This year the Conference season has come to disrupt a new September session of Parliament. Taking three weeks off so all three main parties can have their conference seems an old fashioned indulgence. It has been made more vexatious by the changing nature of party conferences.
The Conservative party conference used to be a big annual event, when the members competed by ballot to get a place at the seaside. The conference allowed members to speak and vote on important issues, to criticise Ministers and senior officials of the party, or to lobby them to make things better. There could be a sense of danger for the platform and the leadership, forcing them to think and to defend their positions.

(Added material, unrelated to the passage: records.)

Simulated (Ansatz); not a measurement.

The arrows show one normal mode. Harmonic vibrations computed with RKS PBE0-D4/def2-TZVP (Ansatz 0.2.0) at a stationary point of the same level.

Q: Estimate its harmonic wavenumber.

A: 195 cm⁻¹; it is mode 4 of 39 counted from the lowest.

Today it is very different. There will be no great debates on the floor of the conference about the things that cause disagreement. There will be no knife edge votes, as the membership tries to assert a different view. There will be lots of lobbyists from companies and organisations, well mannered presentations on a range of topics, and a bored media looking for trouble when it is in short supply.
There will still be lots of fringe meetings, but many of these will be paid for by interest groups and will be polite exchanges on a number of technical and professional matters with no great issues of principle or politics intruding.
I will go again this year to the conference, because I have been asked to speak on various topics at various meetings. I do think, however, it is time for the parties to move on, to recognise that the modern world does not want a four day party conference. Members think it a dear week and not always a fruitful one, which is why we no longer need a ballot box to settle who can go.
The death of the conference is a product of the era of spin. It is, apparently, bad form to show disagreement in public. It would put people off, we are told, to see that within a large party which is naturally a coalition of views and interests there are people with differing views and voices. I take the opposite view. I think it a sign of party strength and democratic vitality if people within parties disagree and debate. They should of course stick to the issues and avoid venom and personality abuse. Proper debate about things that matter is what we should be offering. Parties have democratic ways of settling disagreements and need to show the public how a view has been formed or a position arrived at.
Now we have a coalition government between two parties, we can have some debate between the coalition partners. Mr Clegg has assured his party that they will be fighting as Lib Dems at the next election, scotching rumours of the Lib Dems and Conservatives entering an electoral pact. In Wokingham my advice to Councillors is to continue to run the Council with two parties, one as the majority and the other as the opposition. On Parliamentary matters I have always avoided personal attack in elections on the Lib Dem candidate anyway, but am happy to debate openly differences on tax or Europe or anything else that makes us two different parties.